Buyer found for clifftop chalet
Going, going - and almost gone. A clifftop bungalow just yards away from oblivion is set to become a holiday home after a for-sale saga which also teetered on the brink for months. Kenrick, the three-bedroomed chalet at Happisburgh, hit the headlines earlier it the year when people from all over the country showed an interest in buying the blue bungalow despite its precarious position on a crumbling cliff.
An Essex woman will finally buy it this week - after three earlier prospective purchasers were put off by erosion of neighbouring land.Estate agent Nigel Hedge yesterday confirmed the sale by private treaty would go through on Friday for around 9500. It is considerably less than the 17,000 offer which originally topped the bidding in a sealed auction back in January, but nearer the price tag he felt was realistic for the chalet - whose lifespan is at the mercy of the elements and the condition of storm battered sea defences.
The buyer, a woman from Chelmsford, did not want any publicity, but was looking forward to using the chalet as a holiday home. Three earlier sales - the top bids in the sealed auction - had 'fallen apart' as the bungalow next door was demolished when the crumbling cliff made it a safety risk, added Mr Hedge. But a new campaign among villagers to get action over bolstering sea defences was helping boost confidence in the village, where he had also sold another chalet in Beach Road for 6000.

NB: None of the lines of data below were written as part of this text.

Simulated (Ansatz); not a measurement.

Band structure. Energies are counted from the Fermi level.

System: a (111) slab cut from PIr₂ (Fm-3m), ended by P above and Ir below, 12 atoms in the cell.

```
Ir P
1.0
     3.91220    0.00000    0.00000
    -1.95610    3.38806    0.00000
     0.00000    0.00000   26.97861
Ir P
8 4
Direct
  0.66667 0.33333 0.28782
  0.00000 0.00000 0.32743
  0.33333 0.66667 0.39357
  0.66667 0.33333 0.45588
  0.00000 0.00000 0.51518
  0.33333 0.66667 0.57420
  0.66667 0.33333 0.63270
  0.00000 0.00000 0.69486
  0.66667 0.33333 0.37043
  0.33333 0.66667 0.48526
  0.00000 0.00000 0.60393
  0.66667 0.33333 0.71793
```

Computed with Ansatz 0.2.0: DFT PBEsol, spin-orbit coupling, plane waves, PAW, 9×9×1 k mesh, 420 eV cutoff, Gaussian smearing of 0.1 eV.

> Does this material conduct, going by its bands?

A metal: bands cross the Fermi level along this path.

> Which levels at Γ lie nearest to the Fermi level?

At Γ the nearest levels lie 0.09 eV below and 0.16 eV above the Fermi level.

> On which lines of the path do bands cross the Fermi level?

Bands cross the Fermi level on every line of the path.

On Friday night the local action group is holding another public meeting to renew calls for help. Euro MP Clive Needle is being asked what European cash might be available for sea defence schemes, while officials from North Norfolk Council will also be quizzed on their long-running efforts to win Government funding for a Happisburgh protection project. Earlier in the day North Norfolk MP David Prior is meeting villagers to discuss their concerns.
Campaign spokesman Malcolm Kerby said: 'We are concerned about Happisburgh but we realise this is also a national problem which needs one central body responsible for sea defences and given enough funds to solve the problems.' Villagers hoped to find a way forward by a three-pronged campaign at district, Government and European levels.